We file income tax returns in the U.S., Canada and Europe. Without exception, we have completed our domestic and international income tax examinations, or the statute of limitations has expired in the respective jurisdictions, for years prior to 2012.
For financial reporting purposes, income before provision for income taxes for our foreign subsidiaries was $233, $134 and $83 for the years ended December 31, 2022, 2021 and 2020, respectively.
We have historically considered the undistributed earnings of our foreign subsidiaries to be indefinitely reinvested, and, accordingly, no taxes were provided on such earnings prior to the fourth quarter of 2020. In the fourth quarter of 2020, we identified cash in our foreign operations in excess of near-term working capital needs, and determined that such cash could no longer be considered indefinitely reinvested. As a result, our prior assertion that all undistributed earnings of our foreign subsidiaries should be considered indefinitely reinvested changed. In the fourth quarter of 2021, we identified additional cash in our foreign operations in excess of near-term working capital needs, and remitted $203 of cash from foreign operations (such amount represents the cumulative amount of identified cash in our foreign operations in excess of near-term working capital needs). The taxes recorded associated with the remitted cash were immaterial in both 2020 and 2021.
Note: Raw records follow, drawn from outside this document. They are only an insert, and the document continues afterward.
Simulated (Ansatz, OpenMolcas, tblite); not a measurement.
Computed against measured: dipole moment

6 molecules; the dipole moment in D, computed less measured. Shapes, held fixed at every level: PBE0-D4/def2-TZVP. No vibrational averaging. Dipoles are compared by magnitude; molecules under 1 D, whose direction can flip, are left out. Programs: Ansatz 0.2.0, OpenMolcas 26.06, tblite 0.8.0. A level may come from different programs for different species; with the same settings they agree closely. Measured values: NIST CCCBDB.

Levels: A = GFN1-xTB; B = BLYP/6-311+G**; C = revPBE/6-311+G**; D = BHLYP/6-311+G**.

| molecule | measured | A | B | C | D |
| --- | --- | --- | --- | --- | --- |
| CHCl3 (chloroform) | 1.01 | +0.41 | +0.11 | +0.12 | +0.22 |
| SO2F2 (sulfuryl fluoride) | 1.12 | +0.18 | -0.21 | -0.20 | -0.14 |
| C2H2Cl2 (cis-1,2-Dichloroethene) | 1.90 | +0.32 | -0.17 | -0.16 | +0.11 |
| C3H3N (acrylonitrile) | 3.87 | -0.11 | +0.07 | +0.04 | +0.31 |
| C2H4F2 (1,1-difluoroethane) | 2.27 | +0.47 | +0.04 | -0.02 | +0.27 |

We continue to expect that the remaining balance of our undistributed foreign earnings will be indefinitely reinvested. If we determine that all or a portion of such foreign earnings are no longer indefinitely reinvested, we may be subject to additional foreign withholding taxes and U.S. state income taxes. At December 31, 2022, unremitted earnings of foreign subsidiaries were $875. Determination of the amount of unrecognized deferred tax liability on these unremitted earnings is not practicable.
We have net operating loss carryforwards (“NOLs”) of $344 for federal income tax purposes, $201 of which will expire in 2036 and 2037 (while the remaining federal NOLs have an indefinite life), $3 for foreign income tax purposes that expire from 2024 through 2030 and $659 for state income tax purposes that expire from 2023 through 2034.